At five o’clock Nels tells me he wants to go to Vacation Bible School – the last night – after all. I’m standing in the kitchen doorway with a clean kitchen towel and feeling despair. My car isn’t running, I can’t ask anyone to take the child; I have a large meal to get to another family way across Aberdeen. But I told my son to make up his mind and he’s made it up. The lasagna in the oven and a sink full of dishes and I drive him across town.
On the way home and police lights on the side of the road. I’m grateful we are all safe. I have been trying to drive more carefully, noticing others seem more careless during the summer weather.
We are safe. Right? I don’t feel safe. I have been re-living a trauma over and over again, and this has been sapping my strength the better part of a year. I pray, I meditate, I work, I rest, I help others, I am kind to myself. And yet I still haven’t gotten over it. I hear all the correct words in my head – the people who know more than me. They say, “Remember, this happened to your child – it didn’t happen to you. Don’t make it about you.” I know there are people who have the key, who are more correct than I.
And yet I feel a kind of terror I’ve never felt.
I think I sourced it, about three weeks ago in a gathering of relatives and friends of alcoholics. I think I know why I don’t feel safe.
Believe it or not, knowing why I feel so unsafe actually helps. It isn’t something I can share while certain parties are alive. But it is something I can know and share with trusted friends.
Unsafety. I can live in Unsafety. I can do this thing.
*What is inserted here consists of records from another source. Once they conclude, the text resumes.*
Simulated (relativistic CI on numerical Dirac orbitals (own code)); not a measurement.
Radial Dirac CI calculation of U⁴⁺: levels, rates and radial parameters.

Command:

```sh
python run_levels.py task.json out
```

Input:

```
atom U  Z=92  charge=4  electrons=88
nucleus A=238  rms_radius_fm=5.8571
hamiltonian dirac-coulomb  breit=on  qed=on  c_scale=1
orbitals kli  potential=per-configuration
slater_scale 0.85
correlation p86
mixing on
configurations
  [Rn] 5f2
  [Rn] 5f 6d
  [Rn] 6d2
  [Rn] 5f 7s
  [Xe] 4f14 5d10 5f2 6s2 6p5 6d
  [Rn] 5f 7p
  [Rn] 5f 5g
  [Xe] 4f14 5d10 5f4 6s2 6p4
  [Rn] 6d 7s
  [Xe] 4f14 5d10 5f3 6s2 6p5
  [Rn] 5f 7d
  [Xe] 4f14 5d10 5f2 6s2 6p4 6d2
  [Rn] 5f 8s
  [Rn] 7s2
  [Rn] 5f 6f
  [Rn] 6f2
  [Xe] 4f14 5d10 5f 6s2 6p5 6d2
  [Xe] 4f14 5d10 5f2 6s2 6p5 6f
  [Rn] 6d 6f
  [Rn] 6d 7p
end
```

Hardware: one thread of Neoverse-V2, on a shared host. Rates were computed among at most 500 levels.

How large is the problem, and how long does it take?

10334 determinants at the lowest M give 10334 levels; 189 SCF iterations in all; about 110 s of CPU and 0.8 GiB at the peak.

I am very prone to PTSD, and I get it from things that happen to other people, as well as things that happen to me. When I was a child, I suffered from it as a result of a house fire in our neighborhood that killed two young children. For several years, if I heard a fire siren when I was playing in the neighborhood, I would take off for home, and it wasn’t until I was an adult that I understood why. It was a knee-jerk reaction. My point is that you CAN be traumatized by someone else’s trauma, especially when it’s your child. Maybe experts wouldn’t agree with me, but my experience tells me that it can happen.
@Barb
The experts, or at least some of them, do agree with you. Thank you for commenting. I appreciate it.